The Everson Biennial
By Matthew Friday
Postmodernism is one of the worst descriptive terms used in art criticism. By
now its position as a synonym for pluralism has become increasingly complicated
by the integration of poststructuralist theory. The sublime is perhaps one of
the most criticized aspects of Modern art. The combination of awe and aesthetic
appreciation, favored as a descriptive term by the modernist critic Clemant
Greenberg, has been cast out of the vocabulary of art-criticism in favor of
discourse sensitive phrases that avoid any overarching formalist narratives.
To experience the sublime one must be driven out-side oneself by both terror
and beauty, into a moment of pure perception unburdened by the weight of subjective
awareness. Modern art finds it impetus in the logic of the sublime. In his famous
essay, "The Sublime is Now" Barnett Newman describes the quest for
sublimity as manifesting in, "Man's natural desire in the arts to express
his relation to the Absolute." (1) Newman reiterates Greenberg's appropriation
of the Kantian perspective. The sublime must register the absolute in such a
way as to cause the imagination to fail to perform the image. Modern art attempts
to present the fact that the unpresentable exists. Postmodernism in its simplest
form as dialectical opposition to modernism can be viewed as a negative articulation
of the sublime. Modernity strives to free itself from the sentiment of taste
and escape the boundaries of allegory; postmodernity attempts to avoid the nostalgia
for totality, by grounding itself in the ephemerality of representation (2)
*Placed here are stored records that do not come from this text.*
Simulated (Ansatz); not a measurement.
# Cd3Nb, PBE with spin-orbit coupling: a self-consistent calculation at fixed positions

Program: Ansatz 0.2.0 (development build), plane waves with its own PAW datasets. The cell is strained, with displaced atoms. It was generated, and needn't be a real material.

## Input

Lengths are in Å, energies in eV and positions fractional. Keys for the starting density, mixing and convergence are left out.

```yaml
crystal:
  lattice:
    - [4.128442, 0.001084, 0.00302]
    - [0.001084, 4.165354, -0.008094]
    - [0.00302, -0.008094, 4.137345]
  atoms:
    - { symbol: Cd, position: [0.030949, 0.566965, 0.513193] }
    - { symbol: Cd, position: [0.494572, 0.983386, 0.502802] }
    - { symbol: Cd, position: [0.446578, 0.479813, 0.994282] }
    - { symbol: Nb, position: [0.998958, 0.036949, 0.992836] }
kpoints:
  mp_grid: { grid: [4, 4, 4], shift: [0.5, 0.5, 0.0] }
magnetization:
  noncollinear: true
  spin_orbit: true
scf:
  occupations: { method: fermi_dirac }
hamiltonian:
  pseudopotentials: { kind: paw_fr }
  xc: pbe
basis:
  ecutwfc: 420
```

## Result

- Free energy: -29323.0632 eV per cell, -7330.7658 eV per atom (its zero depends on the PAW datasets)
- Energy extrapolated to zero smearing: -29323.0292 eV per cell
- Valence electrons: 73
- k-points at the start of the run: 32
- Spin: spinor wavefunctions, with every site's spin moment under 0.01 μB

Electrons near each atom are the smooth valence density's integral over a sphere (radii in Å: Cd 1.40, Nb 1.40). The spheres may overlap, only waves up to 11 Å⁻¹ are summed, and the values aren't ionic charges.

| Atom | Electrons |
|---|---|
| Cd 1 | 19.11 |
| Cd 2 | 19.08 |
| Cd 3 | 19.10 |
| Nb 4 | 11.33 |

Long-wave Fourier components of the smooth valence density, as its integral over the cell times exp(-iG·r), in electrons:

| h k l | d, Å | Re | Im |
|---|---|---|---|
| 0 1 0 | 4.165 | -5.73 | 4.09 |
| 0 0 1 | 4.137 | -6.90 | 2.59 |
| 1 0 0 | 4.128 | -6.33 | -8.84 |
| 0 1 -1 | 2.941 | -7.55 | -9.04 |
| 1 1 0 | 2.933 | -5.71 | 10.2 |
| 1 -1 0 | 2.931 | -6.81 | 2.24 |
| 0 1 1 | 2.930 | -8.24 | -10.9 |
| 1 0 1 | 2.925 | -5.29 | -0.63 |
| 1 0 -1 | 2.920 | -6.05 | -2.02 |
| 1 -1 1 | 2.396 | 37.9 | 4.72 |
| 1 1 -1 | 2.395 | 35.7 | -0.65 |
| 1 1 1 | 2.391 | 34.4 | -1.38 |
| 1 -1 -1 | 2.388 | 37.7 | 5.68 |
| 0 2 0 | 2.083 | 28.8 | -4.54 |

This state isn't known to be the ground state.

. The postmodern sublime is a register of tension; an impossible longing; the
transcendence of the mundane; a catchy title and a good place to begin a discussion
of the Everson Biennial 2000.
A photograph attempts to, "fix the transitory, the ephemeral, in a stable
and stabilizing image."(3) The photographs in the Everson Biennial offer
us a fragmentary text through which we read overlapping discourses. The ephemeral
and contingent nature of photography revels in the effluvium of the nominal
world and it is through these discarded moments of history that we can bear
witness to the intersection of desire and failure. Maria Alos' Come and Play
No.3 enframes the overproduction of desire created by a society haunted by the
spectacular drive of commodification. This simply constructed triptych bears
glossy duratrans images that radiate a cold neon light from within their antiseptic
plexiglas boxes. Two Monster Mouth Candy Tongues © thrust forward and threaten
to penetrate the banal central image of a frosted cookie in the shape of a garishly
dressed girl. The Monster Mouth Candy Tongues © are the postmodern bastardization
of the lollipop, now fully present and transparent as an oral fetish. The plastic
heads of these containers bear exposed brains and slick musculature suggesting
the shattered visage of a traffic accident victim, from this ruin protrudes
the glistening surface of a tumescent candy coated tongue / phallus. Alos' photographs
trace the paths of repressive desublimation and in doing so reveals the failure
of that desire to procure the object of its original intent in a capitalist
system. The commodification of the abject attempts to contain the dissolution
of boundaries, be they physical, sexual or psychological, for packaging and
sale.
If the sublime exists as a state of desirelessness, then it can only be represented
as an absence. These absences are captured with an elegant gesture in Jane Marsching's
Pareidolia, or Making Something out of Nothing . The spinning photographs of
meson transmissions provide evidence of the invisible, while they themselves
register as only a flickering ephemerality. Desire and failure are immanent
in Melissa Friedling's Mercedes P+II film stills. Disturbingly organic telephones
and electrical cables share space with Bladerunnerish women wearing excessive
hats. Like Alos' tongues, Friedling's hats transgress the boundaries of organic
and inorganic, negotiating the hybrid space where the abject flowers. This territory
is enscribed in the work of Jodi Benedict and another piece by Maria Alos. Both
works threaten to rupture the divisions between external and internal. Benedict's
Fortress evokes the moments of fear and safety experienced by children. Fortress
consists of several found wood slats hanging from the ceiling recalling the
comfortable territory of the tree house or backyard fort. Around the bottom
of each slat grows a thick cluster of wasps' nests. The piece swings gently
in the eddies caused by passing viewers, threatening immediate harm if one were
to stray to close and brush up against the fragile geometry of the nests. Jacques
Lacan described the uncanny as that which defies or unsettles the confines of
descriptive stability. The sting of wasps are not simply a threat of injury,
they represent a moment where the thin membrane which divides self from other
is ruptured, allowing an instant where neither can be mapped. The colored saliva
contained in Maria Alos' Come and Play No. 2 is the abject contained, but with
the possibility of immediate contagion. This beautiful work consists of several
sweating jars of colored saliva and lollipop sticks, back-lit by a neon light.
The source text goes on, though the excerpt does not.